This has similarities to the “Dot-Com” craze in the late 90s and early 2000s. Back then the euphoric pulse was quite similar, whereby company fundamentals were ignored for a trendy company name, lots of quick money was made followed by an abrupt crash and enormous loss of wealth.
These last few months the line between investing and entertainment has blurred and is contributing to the disconnect between stock market returns and the gloomy state of the global economy. As newbie traders see amazing returns in their risky day-trading efforts it breeds overconfidence leading to a false sense of security. Eventually there is always a fool left holding the stock nobody else is willing to buy.
While sidelined sports gamblers are trying their hand at a day-trading gold rush, does this mean the average investor is doing the same? Thankfully, and surprisingly, no. In fact, a recent Wall Street Journal article stated that nearly 95% of those in 401(k)’s run by Vanguard did absolutely nothing during the first four months of 2020, instead opting to stay the course during choppy waters.
This is different than scary markets of the past. Maybe it was because of the sudden nature of the stock market pullback, there just wasn’t enough time to let it all soak in before the government stepped in and things started going back up. Or perhaps the typical individual investor has learned that panic selling is not a productive strategy. This pattern won’t last, however; a longer bear market will once again rattle nerves resulting in irreversible damage. It’s just how we are wired.

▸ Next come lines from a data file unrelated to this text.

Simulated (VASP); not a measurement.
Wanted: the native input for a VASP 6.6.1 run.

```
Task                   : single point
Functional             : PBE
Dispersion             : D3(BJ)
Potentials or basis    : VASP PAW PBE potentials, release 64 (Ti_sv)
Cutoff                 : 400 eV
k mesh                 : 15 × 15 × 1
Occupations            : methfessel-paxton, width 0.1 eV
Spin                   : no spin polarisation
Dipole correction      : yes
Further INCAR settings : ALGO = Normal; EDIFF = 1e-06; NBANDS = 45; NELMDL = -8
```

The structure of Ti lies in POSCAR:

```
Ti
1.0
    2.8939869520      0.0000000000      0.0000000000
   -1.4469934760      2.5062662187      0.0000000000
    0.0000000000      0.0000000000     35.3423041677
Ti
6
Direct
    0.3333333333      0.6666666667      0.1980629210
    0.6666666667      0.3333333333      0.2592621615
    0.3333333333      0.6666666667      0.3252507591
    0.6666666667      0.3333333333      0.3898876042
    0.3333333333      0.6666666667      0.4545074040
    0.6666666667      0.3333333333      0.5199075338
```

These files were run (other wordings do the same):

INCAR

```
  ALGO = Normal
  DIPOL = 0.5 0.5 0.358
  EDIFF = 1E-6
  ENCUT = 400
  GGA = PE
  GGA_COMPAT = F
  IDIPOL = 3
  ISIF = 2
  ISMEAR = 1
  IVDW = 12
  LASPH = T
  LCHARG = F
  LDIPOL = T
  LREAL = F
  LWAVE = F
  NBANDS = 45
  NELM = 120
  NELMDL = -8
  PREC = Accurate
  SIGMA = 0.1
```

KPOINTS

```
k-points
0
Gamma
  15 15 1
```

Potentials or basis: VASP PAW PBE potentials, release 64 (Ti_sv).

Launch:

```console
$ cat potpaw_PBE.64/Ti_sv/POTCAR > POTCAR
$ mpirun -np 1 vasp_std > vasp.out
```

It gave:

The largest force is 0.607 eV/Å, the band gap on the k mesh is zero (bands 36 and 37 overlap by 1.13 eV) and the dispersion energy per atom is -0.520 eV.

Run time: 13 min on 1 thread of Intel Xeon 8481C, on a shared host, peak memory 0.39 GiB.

Finding the right mix of risk (stocks) and stability (bonds) and then sitting quietly in your room has proven to pay off over the long term. Even during recessions, you will be reinvesting dividends and purchasing new shares in your 401(k) at a discount. Acquiring more shares is controllable, the price of each share over the short term is not.
Don’t be hoodwinked with false comforts of market timing strategies and quick profits from day-trading. As the 19th century American humorist Josh Billings once wrote, “It’s not what a man don’t know that makes him a fool, but what he does know that ain’t so.”